CALIFORNIA, USA — Wearing a red and white checkered dress for what appeared to be old school pictures, Odessa Perkins looked back at an image of herself as a four-year-old with a grin on her face.
In this picture, Perkins is smiling, even though her family gave her nothing to smile about during those young years.
“I started being touched around between four and six years old, which is a sort of form of grooming because anyone who's going to do anything like that to you is not going to straight out start doing what they're going to do,” Perkins said
By the age of seven, she was raped.
“I was actually penetrated when I was about seven years old and then that just went on forever,” Perkins said.
By 13, she was being passed around.
“I started being trafficked around high school, about 13 years old," she said. "I was actually trafficked by my mother.”
She shared more details about the person she was supposed to trust the most.
“She would have me take showers, we would put on perfume and different things like that," Perkins said. "Then she would walk me down the street from where we lived and have the drug dealers and different things like that pick me up. They would take me to the hotels and do whatever it is they wanted me to do.

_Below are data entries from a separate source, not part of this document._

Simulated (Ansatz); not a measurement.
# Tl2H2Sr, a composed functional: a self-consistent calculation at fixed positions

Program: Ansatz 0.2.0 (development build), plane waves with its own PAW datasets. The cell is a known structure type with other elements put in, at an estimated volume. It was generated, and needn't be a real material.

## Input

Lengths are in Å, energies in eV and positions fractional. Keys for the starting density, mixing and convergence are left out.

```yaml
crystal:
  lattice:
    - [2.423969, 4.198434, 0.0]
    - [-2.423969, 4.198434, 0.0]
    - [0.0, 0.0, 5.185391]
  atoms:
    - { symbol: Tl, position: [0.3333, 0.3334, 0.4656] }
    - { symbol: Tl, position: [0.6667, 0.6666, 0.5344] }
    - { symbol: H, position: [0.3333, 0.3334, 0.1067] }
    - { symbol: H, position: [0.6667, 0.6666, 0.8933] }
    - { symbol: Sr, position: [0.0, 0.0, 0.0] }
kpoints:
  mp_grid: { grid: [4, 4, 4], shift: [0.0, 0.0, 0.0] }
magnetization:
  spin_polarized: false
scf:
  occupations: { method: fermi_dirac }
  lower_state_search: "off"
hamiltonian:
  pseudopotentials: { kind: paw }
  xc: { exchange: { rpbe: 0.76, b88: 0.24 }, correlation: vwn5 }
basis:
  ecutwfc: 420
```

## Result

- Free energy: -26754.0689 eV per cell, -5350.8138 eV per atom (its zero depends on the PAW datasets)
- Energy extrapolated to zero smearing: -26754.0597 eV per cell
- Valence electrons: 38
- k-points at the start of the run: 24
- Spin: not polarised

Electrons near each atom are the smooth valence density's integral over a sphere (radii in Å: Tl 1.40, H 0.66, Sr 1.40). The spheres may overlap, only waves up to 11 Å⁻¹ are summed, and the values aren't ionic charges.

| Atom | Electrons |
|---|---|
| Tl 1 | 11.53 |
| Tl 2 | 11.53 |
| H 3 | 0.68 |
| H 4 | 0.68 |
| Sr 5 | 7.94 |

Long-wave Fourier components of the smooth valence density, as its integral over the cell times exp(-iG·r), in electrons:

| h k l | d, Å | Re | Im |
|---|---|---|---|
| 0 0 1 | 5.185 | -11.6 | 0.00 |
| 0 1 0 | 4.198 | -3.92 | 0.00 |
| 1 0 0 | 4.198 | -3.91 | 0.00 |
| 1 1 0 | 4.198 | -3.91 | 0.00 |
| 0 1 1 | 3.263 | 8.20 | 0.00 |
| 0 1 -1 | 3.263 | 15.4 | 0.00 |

It did not stop with her mother.
“My uncle molested me multiple times, and my grandfather molested me, and then a bunch of strange men,” she said.
Doubting her value in this world, Perkins ended up in several abusive relationships.
“I was with my children's father, and he used to take my welfare check," she said. "And one time, I just refused to give it to him, and so I ran into the bathroom and he busted the bathroom door open and I'm standing by the door, and he hit me so hard that I flew back into the bathtub. And just that one hit blacked both my eyes, busted my nose and my lip.”
Perkins knew she wanted to help other young kids avoid her fate.
“I became an at risk counselor because when I was growing up, no one asked me what was wrong? Why was I doing all these things in school?" she said. "Maybe I wouldn't have went through all of these things
She wanted to help the rest of the state.
“We went to the state Capitol to try to turn human trafficking into a violent and serious crime because it's a misdemeanor, and to me, I sat down with all these different senators,” Perkins said.
Domestic violence has the word violence in it, but California does not consider domestic violence a violent felony. It's the same story with human trafficking and rape of an unconscious woman.
Due to Prop 57, committing these crimes can mean shorter sentences and early releases. Voters were the ones who approved the measure back in 2016 at the request of then-Governor Jerry Brown who was trying to make up for decades of tough-on-crime policies.
Prop 57 lightened sentences for non-violent felonies, but the proposition did not specify which felonies would be deemed non-violent. Instead, it only listed 23 kinds of crimes that are considered violent.
Critics at the time said this would lead to early releases- and still argue- that they were right.
Perkins teamed up with Republican Senator Shannon Grove (R- Bakersfield) and other bi-partisan lawmakers to change the definition.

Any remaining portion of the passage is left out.